The Balcony Box

Commentary on global economic theatre

Watching and waiting

Julius, 30 January 2010

Is it just me, or does the world economy seemed to be in suspended animation–a butterfly pinned to the corkboard?  Or perhaps a weightless astronaut at the apex of a parabolic rocket shot?

The much-ballyhooed restocking effect finally showed up in the Q4 GDP report, but all was not well in other areas: notably consumption, whose growth delined on a quarterly basis.  Where is the final demand coming from?  Build it and they will come?

An then there is Greece and Spain and Japan and Ireland and the UK and…how will any of them avoid outright default or the printing press?  The overly subscribed Greek debt issue was completely underwater in the span of two days, as spreads continued to widen.  Buyers’ remorse indeed.  How long until catastrophe?

And then Obama’s call for doubling exports in five years.  How will that be possible without a dramatic weakening of the dollar against the people’s currency?

Big changes are brewing.  Don’t look down.

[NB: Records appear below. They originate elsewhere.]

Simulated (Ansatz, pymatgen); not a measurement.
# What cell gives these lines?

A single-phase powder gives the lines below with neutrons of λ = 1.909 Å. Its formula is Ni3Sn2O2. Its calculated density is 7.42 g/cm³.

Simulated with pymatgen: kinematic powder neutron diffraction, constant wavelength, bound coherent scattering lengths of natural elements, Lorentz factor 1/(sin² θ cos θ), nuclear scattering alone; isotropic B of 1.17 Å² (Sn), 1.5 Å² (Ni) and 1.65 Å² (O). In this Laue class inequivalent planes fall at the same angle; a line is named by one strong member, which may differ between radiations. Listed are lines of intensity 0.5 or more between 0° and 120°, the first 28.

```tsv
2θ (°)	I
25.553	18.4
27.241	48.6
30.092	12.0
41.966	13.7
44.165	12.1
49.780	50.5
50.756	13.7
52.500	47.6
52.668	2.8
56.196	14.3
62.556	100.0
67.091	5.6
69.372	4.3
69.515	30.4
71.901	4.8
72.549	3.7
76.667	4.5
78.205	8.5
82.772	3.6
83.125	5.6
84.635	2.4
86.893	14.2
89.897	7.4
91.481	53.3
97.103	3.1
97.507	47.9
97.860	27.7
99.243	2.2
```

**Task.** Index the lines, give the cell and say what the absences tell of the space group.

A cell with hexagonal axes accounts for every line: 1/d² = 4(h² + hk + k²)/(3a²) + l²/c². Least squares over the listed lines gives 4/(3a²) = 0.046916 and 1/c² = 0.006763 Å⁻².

How long until China pops?

David, 28 January 2010

Given its centrally administered economy, who knows.  But the latest real estate market statistics suggest a bust cannot be too far off.  According to NPR:

  • Chinese property sales rose 75% in 2009
  • The price of a new apartment in Shanghai is up 68% year on year
  • 85% of Chinese cannot afford to buy properties

Of course, “not everyone is convinced there is a property bubble”.

2010 and Beyond

Julius, 3 January 2010

The next ten years will be perilous.  As much as it did the Aughts, one word will define the Teens: volatility.  In my opinion there are three large risks to the world economy over the next ten years:

  1. Cascading currency crises
  2. Cascading sovereign defaults
  3. Geopolitical conflict

These risks are all interrelated, so the likelihood that one occurs and the others do not is slim.  The sad fact of the matter is that as we enter the Teens, we have no comprehensive way to deal with the debt overhang that is now plaguing the public sector.  Of course, a private sector that wasn’t overleveraged could conceivably shoulder the load and grow the economy by leveraging up and relieving the strain on the public sector.  Alas, we are all tapped out.

I personally expect that quantitative easing will continue intermittently (causing great volatility in the process) until some currency or government blows sky high.  Then the real fun begins.